Four quick questions with Jeremy and Christopher on our small group trip to Turkey
In advance of our fascinating small group trip to Turkey in March 2022, taking in Istanbul, Bursa, the Dardanelles Strait, Gallipoli, Troy and Assos, we asked our trip leaders – author, travel writer and broadcaster, Jeremy Seal, and Co-Owner + Director of cazenove+loyd, Christopher Wilmot-Sitwell – to answer four quick questions about the upcoming adventure:
What inspired this journey?
Christopher: “Originally, we devised this journey as a way to see Gallipoli from the sea. My great-uncle fell at the battle, aged just 19, and I felt that myself and others might see a trip like this as an excuse to visit the battlefield. Then, on talking to Jeremy Seal, we felt that taking in much, much more than just Gallipoli would make for a more rounded and complete insight into modern and ancient Turkey.”

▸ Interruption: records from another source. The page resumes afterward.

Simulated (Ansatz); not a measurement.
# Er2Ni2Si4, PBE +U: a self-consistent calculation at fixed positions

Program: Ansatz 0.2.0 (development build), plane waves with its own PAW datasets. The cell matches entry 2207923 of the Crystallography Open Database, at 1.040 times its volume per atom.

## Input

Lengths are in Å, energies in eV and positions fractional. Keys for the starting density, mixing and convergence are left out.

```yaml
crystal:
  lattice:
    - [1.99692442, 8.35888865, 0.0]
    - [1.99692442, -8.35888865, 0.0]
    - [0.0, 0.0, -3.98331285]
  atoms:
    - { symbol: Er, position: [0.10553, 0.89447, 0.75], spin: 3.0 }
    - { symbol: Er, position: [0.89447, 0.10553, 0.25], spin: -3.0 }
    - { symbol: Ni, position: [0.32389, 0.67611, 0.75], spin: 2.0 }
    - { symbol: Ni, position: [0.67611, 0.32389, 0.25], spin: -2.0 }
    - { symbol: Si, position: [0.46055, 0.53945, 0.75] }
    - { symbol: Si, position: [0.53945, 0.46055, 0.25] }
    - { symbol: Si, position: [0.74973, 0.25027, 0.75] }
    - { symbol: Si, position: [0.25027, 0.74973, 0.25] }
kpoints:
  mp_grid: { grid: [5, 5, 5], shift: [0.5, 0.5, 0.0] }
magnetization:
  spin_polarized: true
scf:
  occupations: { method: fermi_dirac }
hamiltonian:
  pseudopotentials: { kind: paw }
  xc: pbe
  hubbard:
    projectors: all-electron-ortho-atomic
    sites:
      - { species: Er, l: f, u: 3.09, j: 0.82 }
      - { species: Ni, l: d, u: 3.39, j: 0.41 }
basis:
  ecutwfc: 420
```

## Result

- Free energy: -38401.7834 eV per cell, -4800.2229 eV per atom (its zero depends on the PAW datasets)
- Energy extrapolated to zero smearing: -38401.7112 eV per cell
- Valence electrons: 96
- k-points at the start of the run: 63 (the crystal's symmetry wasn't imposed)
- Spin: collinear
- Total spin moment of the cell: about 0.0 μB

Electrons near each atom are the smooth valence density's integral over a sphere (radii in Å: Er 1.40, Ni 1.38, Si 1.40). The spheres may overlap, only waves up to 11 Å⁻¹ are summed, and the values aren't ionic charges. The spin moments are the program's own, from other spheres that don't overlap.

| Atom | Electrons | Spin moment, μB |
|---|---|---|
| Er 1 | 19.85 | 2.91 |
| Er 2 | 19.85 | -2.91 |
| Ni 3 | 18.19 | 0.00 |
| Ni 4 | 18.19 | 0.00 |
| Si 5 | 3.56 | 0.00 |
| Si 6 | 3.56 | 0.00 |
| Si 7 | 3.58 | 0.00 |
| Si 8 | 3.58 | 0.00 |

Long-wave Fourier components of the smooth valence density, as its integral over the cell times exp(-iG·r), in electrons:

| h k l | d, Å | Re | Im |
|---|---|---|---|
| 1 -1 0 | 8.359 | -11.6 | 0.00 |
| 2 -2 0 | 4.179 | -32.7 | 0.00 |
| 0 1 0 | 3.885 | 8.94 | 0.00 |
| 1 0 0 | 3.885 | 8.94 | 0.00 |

Jeremy: “It’s so different. There are so many Turkey itineraries – along the Aegean and Med coasts, in Istanbul and to the interior – but it’s vanishingly rare that one undertakes anything like this. This is a great way of combining the magnificent city of Istanbul with the sites both on the shores of the Sea of Marmara and the Aegean coast. I’ve long been a fan of moving between sites by sea in Turkey, typically by gulet schooner along the Med; and this does something similar, in considerably greater comfort in the Sea of Marmara and beyond. I’m also struck by the way that history echoes, not least at Troy and Gallipoli, and the fabled campaigns there some 3 millennia apart.”
Why the Halas 71?
Christopher: “We were introduced to the owner of this vintage yacht by a friend and client who had sailed on her. So stylish and special, she is the perfect way for a relatively small group of us to travel in comfort – and the image of navigating into or out of the city of Istanbul on such a vessel, let alone travelling further, caught the imagination.”
Jeremy: “Well, it seems there’s nothing quite like her…”
What are you most looking forward to?
Christopher: “Personally, visiting where my great-uncle fell on the battlefield will be special. A cousin has found me the detailed narrative of the day he fell and we can be fairly certain of the situation on the ground. Seeing the lie of the land is so much more powerful than looking at a map or a diagram of a battle and human stories come to life. But I’m also longing to feel the fresh sea breeze as we sail along the famed Bosphorus and the Dardanelles Strait, as well as looking forward to exploring vibrant Istanbul and, of course, tasting all those delicious Turkish dishes in some of the city’s best restaurants.”
Jeremy: “I am particularly looking forward to our time on the Gallipoli Peninsula, not least because this is among the most beautiful and unspoilt sections of the Aegean coast – its status as a graveyard for hundreds of thousands of combattants, on both sides, often in unmarked graves, has ensured almost no development whatsoever. The flora and birdlife are also wonderful.”
Why should someone join this trip?
Christopher: “I’m hoping that a number of people from families whose men fell at Gallipoli in 1915 will join the trip – perhaps some from Australia and New Zealand. However, with Turkey as ever on the tectonic plate between East and West and so in the news recently with both Brexit and Syria, I think that anyone with a general interest in politics, history and culture will grab this opportunity of seeing so many aspects of Turkey with a guide of Jeremy Seal’s calibre.”
Jeremy: “I think it’s unique and rich in varied and extraordinary attractions as well as wonderful landscapes: leaving Istanbul by sea, for example, passing through the Dardanelles, seeing Troy and Gallipoli, and all in as comfortable a manner as possible.”